Embrace of Classicism

The Eighteenth-Century Church in Britain

by Terry Friedman
2011 Paul Mellon Center, 617 pages, 100

This formidable book is both beautifully illustrated and exhaustively researched, and for what it lacks in historical synthesis, it makes up for in sheer quantity of detail. It covers a period that began with the completion of Sir Christopher Wren’s Saint Paul’s Cathedral, representing the eighteenth-century Baroque tradition, and it ends at a time when church design was largely inspired by Neoclassicism based on an archaeological revival of the antique past.

The book is a lengthy 617 pages, with 739 illustrations, a great number of which are in full color. Freidman is an architectural historian and art curator who has dedicated his career to a detailed study of archival material, both drawings and written documents that explain the conditions and methods of English church building. He has divided the book into four parts, each with a distinct theme: churchgoing, church building, the medieval traditions, and the classical traditions. These topics aptly suggest that the book is not just about architecture, but about the whole social and economic context of religious architecture.
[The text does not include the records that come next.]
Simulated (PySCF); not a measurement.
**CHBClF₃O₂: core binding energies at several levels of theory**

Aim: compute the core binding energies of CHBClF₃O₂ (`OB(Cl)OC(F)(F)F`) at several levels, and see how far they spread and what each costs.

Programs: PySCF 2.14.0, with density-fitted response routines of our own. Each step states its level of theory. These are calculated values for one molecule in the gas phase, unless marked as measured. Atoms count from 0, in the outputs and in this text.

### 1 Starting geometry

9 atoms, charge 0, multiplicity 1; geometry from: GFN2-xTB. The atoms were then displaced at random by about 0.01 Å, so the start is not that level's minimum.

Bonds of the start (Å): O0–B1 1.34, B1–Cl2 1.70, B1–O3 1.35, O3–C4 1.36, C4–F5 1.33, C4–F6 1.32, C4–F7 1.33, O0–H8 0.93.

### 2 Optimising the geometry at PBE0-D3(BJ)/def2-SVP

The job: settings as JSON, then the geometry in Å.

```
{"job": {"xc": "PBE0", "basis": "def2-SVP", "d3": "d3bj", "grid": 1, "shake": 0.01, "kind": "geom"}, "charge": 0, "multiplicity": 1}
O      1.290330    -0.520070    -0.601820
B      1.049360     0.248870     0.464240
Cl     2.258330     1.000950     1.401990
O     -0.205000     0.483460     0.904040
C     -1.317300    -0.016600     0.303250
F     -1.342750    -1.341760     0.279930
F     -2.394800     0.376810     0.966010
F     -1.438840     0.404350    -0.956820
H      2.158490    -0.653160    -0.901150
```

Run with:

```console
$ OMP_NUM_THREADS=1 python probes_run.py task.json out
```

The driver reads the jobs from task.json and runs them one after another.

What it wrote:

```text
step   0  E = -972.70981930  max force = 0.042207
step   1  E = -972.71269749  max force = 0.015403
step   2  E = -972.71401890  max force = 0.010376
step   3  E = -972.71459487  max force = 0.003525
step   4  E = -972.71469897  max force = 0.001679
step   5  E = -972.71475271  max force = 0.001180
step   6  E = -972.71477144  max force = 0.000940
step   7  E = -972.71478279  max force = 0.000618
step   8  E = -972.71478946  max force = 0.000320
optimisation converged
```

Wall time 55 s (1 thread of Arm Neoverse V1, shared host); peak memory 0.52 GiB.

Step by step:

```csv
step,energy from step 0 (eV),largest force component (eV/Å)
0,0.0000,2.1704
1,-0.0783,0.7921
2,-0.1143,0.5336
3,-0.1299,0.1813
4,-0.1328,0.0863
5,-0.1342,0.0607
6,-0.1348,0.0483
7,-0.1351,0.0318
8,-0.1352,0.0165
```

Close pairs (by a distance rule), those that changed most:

This is especially evident in Part I, which includes topics such as accommodating the congregation, the vicar’s life, fund-raising, and the range of activities connected with church-going–from cradle to grave–worship, musical concerts, weddings, baptisms, catechisms, and funerals. The distinctions between British churches and those on the continent are also explained. Since most churches of the seventeenth century had been built for Anglican congregations, they were therefore characterized by a repudiation of the doctrine of the Catholic Church, notably transubstantiation and devotion to the Virgin and saints. Most notably they allowed for involvement in the communion service, requiring, for instance, the removal of pre-Reformation chancel screens and bringing the pulpit and reading desks into the nave. The emphasis was now on preaching and receiving the Word rather than the reception of the sacraments.

By 1800 London had 315 churches, 103 parish churches and over 100 chapels. There were also country house chapels, which were either within a main house or an independent building within estate grounds. During the course of the eighteenth century there appeared a number of new religious building types, including nonconformist chapels, characterized by architectural modesty together and an absence of steeples, marking a strong contrast to the Baroque tradition. They were practical and carried the expediency of anonymity, built mostly by Presbyterians, Methodists, Baptists, or Quakers.

 

 

Saint Paul, Depford, London by Thomas Archer, 1712. Photo: Steve Cadman

Part IV of the book would be of most interest to those concerned with Classical architecture. During the period 1700 to 1730, most churches were designed in the Classical style, though as the author points out, there was anything but stylistic hegemony as traditionally portrayed in architectural histories. Instead they ranged from full-blown Continental Baroque and English modifications of the Baroque as practiced by Wren, James Gibbs, Thomas Archer, and Nicholas Hawksmoor, to essays in Early Christian architecture and a resurrection of antique temple forms. By the 1730s, Palladian patterns were embraced, influenced by the publication of several English editions of I quattro libri d’architettura, plus a renewed interest in the work of Inigo Jones. Even during this time there was a core group of architects who practiced in the Medieval and Gothic Revival traditions.

At the end of the century there was a change from an emphasis on the Baroque or Palladian to a reinvention of the antique in a succession of radical experiments. Friedman suggests that the Church of Sainte-Genevieve (the Pantheon) in Paris, with its exclusive use of colossal Corinthian columns, was the most important influence on British architecture in the second half of the eighteenth century. Neoclassicism differed from the preceding Palladian Classicism in terms of grandeur and the more prominent use of columns. This shift in attitude to embrace classical antiquity was further supported by the founding of the Society of Dilettanti, which sponsored the Greek excursions of James Gibbs and Nicholas and Revett in the 1750s and produced the first detailed drawings of Greek antiquities. Others followed in their study of classical architecture, including George Dance, Robert Adam, William Chambers, and James Paine, all of whom made significant contributions to British church architecture. The author relies heavily on extensive quotes from diaries, books, journals, articles, and correspondence, some of which could be edited out or paraphrased to make the book more readable. It is, however, an encyclopedic work that immeasurably enriches our understanding of eighteenth-century British architecture.